I’ve been climbing since 2012, and in that time I’ve owned three pairs of climbing shoes, two of those have been the Mythos shoe by La Sportiva. Why? Simply put, it is the only one that fits, and holy hell it fits well.
New to climbing? Shoes shouldn’t hurt
From the get-go, I had so many people tell me “Your climbing shoes shouldn’t be comfortable” and when I complained that they were painful, “That’s how you know they fit right”. I’ve always hated this mentality. Granted, maybe it’s different for an aggressive climber, but for someone who does this for fun, joy, mild competitiveness between friends, and a bloody good workout, hurting feet is not something you look forward to. So why should your hobby cause you pain?!
The fact of the matter is, climbing shoes are to be used as a tool on the wall. If your feet and your shoes are aligned in perfect harmony, one can tell the other to do things that would normally not be possible in street shoes, flip flops, or your own birthday shoes. If you want to balance on a tiny rock, and you are in cahoots with your climbing shoes, they’ll make it happen for you. Climbing shoes can let you spidey up a wall with ease, lean at angles that would sink ships, and seemingly (but not actually) defy gravity. When you create space and movement between your feet and the shoes, this symbiosis is lost, and this is what ‘the pros’ mean when they tell you to suck it up and force your size 10s into baby shoes the shape of a banana. As long as they fit well, snuggly, and don’t allow your foot to move in critical situations, your new climbing shoes shouldn’t bring tears to your eyes.

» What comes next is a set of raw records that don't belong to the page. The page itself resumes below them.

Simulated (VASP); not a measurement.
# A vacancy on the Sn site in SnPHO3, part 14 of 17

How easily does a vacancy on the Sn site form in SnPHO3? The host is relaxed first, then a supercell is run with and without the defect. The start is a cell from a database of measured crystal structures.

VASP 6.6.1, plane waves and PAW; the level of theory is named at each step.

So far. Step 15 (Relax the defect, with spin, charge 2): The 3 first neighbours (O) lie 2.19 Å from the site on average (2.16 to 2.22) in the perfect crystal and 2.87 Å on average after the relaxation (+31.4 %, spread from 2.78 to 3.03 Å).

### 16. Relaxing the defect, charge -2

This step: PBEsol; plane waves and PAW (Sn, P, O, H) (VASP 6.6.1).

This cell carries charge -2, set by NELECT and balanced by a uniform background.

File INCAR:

What’s great about the Mythos climbing shoe?
I have narrow feet. Long, narrow, like a marrow. I used to get called golf club by my sister (only reason I don’t anymore is because I live 4000 miles away now). Regular shoes don’t fit me, and so maybe my first reason why I love the Mythos so much is a little weak – La Sportiva shoes are perfect for narrow feet.
But that’s not all. They’re really soft from the outset. This does mean they stretch quite a lot, so be warned that you will want to size down quite a bit from your street shoe size, and you might need to start off in them tighter than you’d prefer, but once you get them broken in they are a delight. They grip, they have a low profile which makes it good with smaller cracks and footing opportunities, and they don’t smell. Best of all, while all your friends are complaining and taking their shoes off between climbs, these are comfortable enough to keep on for the whole session.
My other pairs of climbing shoes
Any good climber will have a number of climbing shoes on rotation; some for bouldering, others for sport climbs, a pair for outdoors, and a couple of sets for switching out so people think you know what you’re doing. Well I have two pairs; my Mythos and…. some Mythos! This is my second pair as I wore through the first pair in record time. I’m going to get them patched up so I will have two lots in rotation.
Prior to my La Sportiva obsession, my very first climbing shoe was the Evolv Rockstar. Any REI staff member will suppress a giggle when they tell you that Evolv, well, aren’t particularly great shoes. I kinda liked mine, even though they were smelly as all hell, and didn’t grip that well to the wall. Oh, and they were hot pink because that’s apparently how you make things appeal to women. But they wore out quickly, and they weren’t a particularly great fit on my beanpole feet, so I looked at other options.
Will I continue to climb in the Mythos?
Yes! I absolutely love this shoe! We’ve recently started going to Obed and exploring the outdoor bouldering there, and as my requirements are continually changing, the Mythos continues to fit the bill. I do kinda wish they were velcro so I could slip them off easier, but other than that, they still haven’t found a way to let me down.